Élyse — Sculpted Silhouettes with a French Heart
Élyse opens the season with a clear thesis: the bride as architect of her own silhouette. Every gown is built around its corset — boned, structured, treated as part of the design rather than something to hide. Isabella pairs that engineering with a soft A-line skirt and a luminous beaded bodice. Eleanor takes the idea further: a fitted lace corset under a removable satin overskirt — two silhouettes for the price of one, ceremony and reception in a single dress. Eléa does it again in a mermaid cut.
The styling reinforces the mood. Half of Élyse was shot against deep theatrical backdrops — chandeliers in silhouette, shafts of cold light. This is not a collection that pretends to be effortless. It says, clearly: I was made for this. French names — Isabella, Eleanor, Brisé, Naïla, Viora — match the couture sensibility. So do the details: hand-applied beading, lace appliqué on tulle, structured bustiers, and the occasional rule-breaker (Ella, the beaded mini with fringe, exits the rulebook without leaving the world).
If Élyse has a question for the bride, it's: do you want to feel built?
Pearlita — Pearl-Soft Volumes, Hand-Set Crystal
Pearlita answers with a different gravity. Where Élyse is shadow, Pearlita is warm light. The collection was shot in a space that feels like a Mediterranean villa — soft columns, peach-cream walls, daylight that has spent the afternoon being filtered. The dresses follow the room.
Luminara is the keynote: an A-line of layered lace, a full skirt brushing marble. Aurora is its more dramatic sister — off-shoulder, long lace sleeves, a full ballgown skirt. Aura takes the architectural impulse from Élyse and softens it: a fitted lace bodice flows into a satin column skirt with a thigh-high slit, finished with a sheer veil that drapes to the floor. And then there is Noelia — long lace sleeves, fitted mermaid silhouette, photographed standing among scattered pearls. The collection's namesake motif, literal on the floor.
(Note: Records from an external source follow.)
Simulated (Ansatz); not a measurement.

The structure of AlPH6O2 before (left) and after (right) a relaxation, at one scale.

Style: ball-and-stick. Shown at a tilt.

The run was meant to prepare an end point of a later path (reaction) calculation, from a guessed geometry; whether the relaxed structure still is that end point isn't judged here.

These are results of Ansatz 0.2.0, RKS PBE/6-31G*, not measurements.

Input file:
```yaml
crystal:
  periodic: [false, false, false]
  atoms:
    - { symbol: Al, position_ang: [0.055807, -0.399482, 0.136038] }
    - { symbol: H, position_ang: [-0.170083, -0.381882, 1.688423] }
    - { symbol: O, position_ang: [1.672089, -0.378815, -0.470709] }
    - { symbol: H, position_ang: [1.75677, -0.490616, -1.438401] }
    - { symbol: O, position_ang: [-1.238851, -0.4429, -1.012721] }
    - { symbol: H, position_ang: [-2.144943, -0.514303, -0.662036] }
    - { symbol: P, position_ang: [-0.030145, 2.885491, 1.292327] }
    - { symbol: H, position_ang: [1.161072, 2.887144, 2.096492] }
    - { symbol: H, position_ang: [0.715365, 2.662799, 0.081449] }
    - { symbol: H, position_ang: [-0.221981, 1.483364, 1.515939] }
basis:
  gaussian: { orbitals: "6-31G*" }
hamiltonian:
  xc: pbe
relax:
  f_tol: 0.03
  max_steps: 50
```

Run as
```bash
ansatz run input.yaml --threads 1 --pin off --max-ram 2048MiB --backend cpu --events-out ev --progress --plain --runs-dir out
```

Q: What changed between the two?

Pearlita's question is: do you want to feel held by light?
Which One Is Yours?
Most brides assume they have to choose a lane — modern or romantic, structured or flowing, dark or light. Anisa's two collections take the choice seriously without forcing it. A few honest prompts, if you're standing in the middle:
- What does your venue look like at the moment the doors open — marble and chandeliers, or stone and sun?
- When you imagine yourself walking down the aisle, are you taller than usual, or lighter than usual?
- Does the word corset feel like permission or like limitation? Lace?
- Which photograph on this site made you stop scrolling first?
Neither collection is the 2026 collection. They are two of them, and the studio carries both because brides come in both temperatures.